Earlier this year, 20th Century Fox filed a copy infringement and breach of contract lawsuit against Warner Bros over the big screen rights of the upcoming comic book adaptation Watchmen. Fox alleged that it had the “exclusive copyright and contract rights” to “produce and develop the picture and to distribute the work throughout the world.” When the story was first reported, many wrote it off as baseless. Even I assumed that it would be thrown out of court or quickly settled for a small amount of cash. WRONG.
Not only did Judge Gary Feess of the U.S. District Court for the Central District of California deny a motion by Warner Bros to dismiss the lawsuit, but according to Nikki Finke, he appeared to conclude that “Fox could hold some of the rights to the material, even if it did not hold all rights.” Of course, his view could change over the course of litigation, but this doesn’t look good for Warner Bros.

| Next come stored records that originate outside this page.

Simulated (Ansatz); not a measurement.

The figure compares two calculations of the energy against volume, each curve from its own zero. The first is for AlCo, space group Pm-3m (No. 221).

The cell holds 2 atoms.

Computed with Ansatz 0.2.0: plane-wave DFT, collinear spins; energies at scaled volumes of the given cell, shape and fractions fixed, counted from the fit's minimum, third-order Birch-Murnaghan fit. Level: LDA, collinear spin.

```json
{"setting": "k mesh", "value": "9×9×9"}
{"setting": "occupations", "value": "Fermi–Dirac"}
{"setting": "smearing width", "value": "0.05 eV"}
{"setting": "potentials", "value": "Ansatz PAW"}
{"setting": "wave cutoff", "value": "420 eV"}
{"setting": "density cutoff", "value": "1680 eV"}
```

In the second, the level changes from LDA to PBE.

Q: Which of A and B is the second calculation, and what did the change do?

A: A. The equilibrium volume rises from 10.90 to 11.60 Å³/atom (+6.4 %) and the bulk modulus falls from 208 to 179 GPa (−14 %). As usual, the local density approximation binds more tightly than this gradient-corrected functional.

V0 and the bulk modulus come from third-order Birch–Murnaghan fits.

According to the suit, Fox acquired all motion picture rights to Watchmen through a series of contracts with the author, and subsequent screenplays by Charles McKeown and Sam Hamm. This has been certified by the U.S. Copyright Office. In 1994, Fox and producer Larry Gordon entered into an agreement that would require a buy-out payment if a Watchmen movie was ever produced, in addition for profit participation of 2.5 percent of 100 percent of net profits on any motion pictures that result (this includes sequels and spin-offs such as The Black Freighter). According to the lawsuit , neither Gordon nor Warner Bros has paid Fox the buy-out amount. Warner Bros insists that they have the sole rights to the project.
So what does this mean for the future of Zack Snyder’s Watchmen?
Update: Variety says that Fox “could wind up as a profit participant in the film, and could cost Warners millions considering the film’s box office prospects. However, Fox’s legal team says it isn’t looking for monetary compensation and instead wants to prevent the big-budget film from being released altogether.”